This current case is similar to the steel case as there too is an internal rift over lightbulbs with two large European firms at loggerheads. Germany's Osram wants to have duties on lightbulbs from China kept in place as more of its production is in Europe. OTOH, Holland's Philips is keen on having these duties removed as--you guessed it--more of its production is sourced from China. It will be interesting to see how this matter is resolved. My point though is that China can probably take advantage of these internal rifts in a "divide-and-conquer" sense to stall measures against it. From the International Herald Tribune:
The tension over EU imports of cheap, energy-saving bulbs reached its peak this fall when the European Commission, fearing job losses in Europe, postponed plans to remove tariffs on Chinese-made products.
The debate that preceded this action illustrated just how much globalization has transformed international trade and the question that confronts Europeans and others: Does China represent a threat or an opportunity? As much as it pitted European interests against Chinese ones, the dispute also saw two European companies - and two sets of European concerns - clashing with each other.
The company lobbying hardest for an end to duties of as much as 66 percent on Chinese imports was Philips Electronics of the Netherlands, which manufactures many of its light bulbs in China and stands to gain €15 million to €20 million, or $20 million to $29 million, a year if trade barriers are removed. Its rival Osram, a German company that manufactures far fewer light bulbs in China, would benefit far more if duties stayed in place.
As the lobbying and bickering intensified, Osram even challenged Philips's right to be considered a European producer of light bulbs because it outsourced so much of its production.
If the quality of Europe's trade and other relations with China were measured in air miles, the ties might be in excellent shape. EU commissioners who have visited Beijing this year include Günter Verheugen, the commission's vice president, and his colleagues in charge of regional affairs (Danuta Hübner), competition (Neelie Kroes), consumer affairs (Meglena Kuneva), foreign affairs (Benita Ferrero-Waldner) and, of course, the trade commissioner, Peter Mandelson.
Of these, Mandelson is the most regular visitor to Beijing, underscoring the importance of economic ties. On his regular visits, Mandelson has cultivated ties with Bo Xilai, his counterpart. The son of Bo Yibo, one of Chairman Mao's comrades on the Long March, China's trade minister has an intriguing link to Mandelson's home country, Britain; Bo's son is being educated at Harrow, one of England's most elite, and expensive, private schools.
Most [not all--see introduction] meetings between the two men have been cordial, judging from their subsequent public appearances. Compared with the more assertive stance of the United States, the EU's approach has been to tread softly when it comes to trade with China.
But the temperature is rising as the vast imbalance in trade between China and Europe grows relentlessly and European governments increase pressure on Mandelson to get tougher.

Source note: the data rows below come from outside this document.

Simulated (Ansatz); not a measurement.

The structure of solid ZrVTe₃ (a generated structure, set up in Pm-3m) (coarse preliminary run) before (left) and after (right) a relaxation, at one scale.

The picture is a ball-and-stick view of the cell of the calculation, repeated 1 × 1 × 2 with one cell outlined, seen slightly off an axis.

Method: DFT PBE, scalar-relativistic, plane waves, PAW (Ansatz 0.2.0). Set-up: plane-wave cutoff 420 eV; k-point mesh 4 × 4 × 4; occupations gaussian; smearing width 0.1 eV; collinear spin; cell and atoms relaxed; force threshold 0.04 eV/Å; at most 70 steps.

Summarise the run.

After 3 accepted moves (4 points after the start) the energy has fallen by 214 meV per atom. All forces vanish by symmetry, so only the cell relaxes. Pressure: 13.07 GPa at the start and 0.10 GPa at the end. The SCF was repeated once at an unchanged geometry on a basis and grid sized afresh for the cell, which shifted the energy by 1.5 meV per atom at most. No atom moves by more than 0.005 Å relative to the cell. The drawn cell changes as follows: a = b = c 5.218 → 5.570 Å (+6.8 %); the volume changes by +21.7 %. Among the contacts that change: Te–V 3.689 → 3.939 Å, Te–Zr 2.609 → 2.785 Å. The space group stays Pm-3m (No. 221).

In a recent internal commission document, Mandelson conceded that conciliatory tactics toward Beijing had failed to secure concessions for Europe. He went on to propose aligning policy more closely with that of the United States and called for greater use of trade law to hit back at Beijing.
"To some extent, the Chinese juggernaut is out of control," Mandelson wrote in his four-page letter to José Manuel Barroso, president of the European Commission.
Suggesting that China had "failed to respond to a policy of cooperation and dialogue," Mandelson concluded that it was less desirable or necessary than in the past "to distinguish European policy from American policy." The inclination toward protectionism that ran through the letter might be unsurprising from a French or German commissioner. But Mandelson has been one of the Commission's most ardent economic liberals, and regularly argues that resisting the forces of globalization is futile.
As Beijing casts a growing shadow, public opinion in Europe is shifting.
According to a Pew Global Attitudes Project study published in June, the number of those with a favorable image of China declined between 2005 and 2007 by 18 percent in Spain, 16 percent in Britain, 12 percent in Germany and 11 percent in France.
The rise of China - a fact that has been accepted for some time in the United States - has begun to penetrate the European consciousness. With it comes a realization that EU political and foreign policy initiatives - be they related to human rights in Myanmar or to the global battle against climate change - need to take into account what the Chinese are thinking and doing.
According to the European Commission, the EU trade deficit with China grew by one fifth last year and is rising by €15 million an hour, faster than the growth of the U.S. trade deficit with China.
Beijing is now Europe's largest source of manufactured imports, but the 27-nation bloc, with a population of about 470 million people, exports less to China than it does to Switzerland. Nontariff barriers and regulatory discrimination cost European companies trying to invest in China an estimated €20 billion a year, according to the European Commission.
Finance ministers from the 13 countries that use the euro have also gone on record this fall with rare criticism of Beijing's failure to allow the yuan to appreciate against western currencies. There is also growing impatience in Europe with state subsidies given to Chinese exporters, Beijing's failure to crack down on the abuse of intellectual property rights and limited access for EU companies to China's domestic market.
Meanwhile suspect Chinese goods, from toys to toothpaste, are turning up in Europe. Of all the products withdrawn from the European market because of consumer faults, about half come from China.
All this has led Mandelson to conclude that Europe should be more willing to use the dispute settlement procedures of the World Trade Organization to enforce a level playing field - it has begun just one case since 2001 while the United States has begun six - and deploy, as he said in his letter to Barroso, "rigorous use of anti-dumping and other means of trade defense."
Mandelson is drawing up plans to refine European trade defense instruments and he faces tough decisions on whether to start anti-dumping or anti-subsidy cases against China, or action based on laws protecting intellectual property rights.
One of the most difficult issues will be over steel. Mandelson has been asked by European steel makers to defend them against less expensive Chinese imports.
Here again, light is shed on Europe's uncertainty over whether China represents a threat or an opportunity: Asian imports have grown so much that Orgalime, the lobby group for Europe's engineering industry, estimates that only 250,000 European jobs depend on steel making, while about seven million paychecks rely on imported steel.